Is Teach for America helping or hurting our Black schools?
Ingram: “It’s more like an itinerant workforce”
D. Kevin McNeir | 8/22/2013, noon
Weisman says the team of TFAs in Miami are among the most diverse in the U.S., with Black TFAs at an estimated 24 percent.
Pros and cons
T. Willard Fair, president and CEO, Urban League of Greater Miami, Inc., says he’s talked to many principals who seems to be “extremely satisfied” with their TFA instructors.
“One principal at a Liberty City elementary school told me they were the best he’s ever had,” Fair said. “I believe the bag is mixed because we have some teachers in the District that have been here for many years — yet our kids are still failing. Does that mean we should blame that teacher? Should we blame TFAs corp members when their students fail? What we need to do is to better document to what extent experience and training impact our objective, negatively or positively, to turn our schools around.”

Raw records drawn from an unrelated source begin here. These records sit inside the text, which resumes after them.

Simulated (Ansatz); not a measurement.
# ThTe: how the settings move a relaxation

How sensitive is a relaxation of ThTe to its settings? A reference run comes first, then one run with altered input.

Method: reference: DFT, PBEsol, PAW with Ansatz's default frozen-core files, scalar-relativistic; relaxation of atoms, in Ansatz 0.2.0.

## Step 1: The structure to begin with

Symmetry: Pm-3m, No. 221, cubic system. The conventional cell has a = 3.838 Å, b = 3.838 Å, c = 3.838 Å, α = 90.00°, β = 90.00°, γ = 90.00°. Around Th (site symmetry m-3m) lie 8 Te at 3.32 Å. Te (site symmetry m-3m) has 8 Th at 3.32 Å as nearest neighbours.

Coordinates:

UTD President Federick Ingram says that while the TFA program has merits, it is “far from being a panacea for public education.”
“From the data we’ve seen, some 80 to 90 percent of those in TFA leave the profession after serving their two years,” he said. “They’re very much like a blue collar work force — like itinerant workers. But trying to follow a business model in public education is the wrong idea. School districts like TFA because they don’t have to worry about raising wages or providing benefits like health care to those young teachers. The bottom line is that far too many of our Black schools are understaffed and under-resourced. That impacts schools whether the teachers are experienced or new to the field like TFA corp members.”
Ceresta Smith, 59, and a 25-year teaching veteran with M-DCPS says Blacks in Miami need the best and most experienced teachers if they are going to ever perform at academic levels equivalent to whites.
“I disagree with throwing young people into classroom with very little training and no experience,” she said. “They are just rotating in and out. From what I can see, TFA is no more than a temp service and it needs to either be fixed or replaced. How can someone from the other end of the U.S. be expected to really teach Hispanic or Haitian children whose cultures are so different and who speak English as their second language?”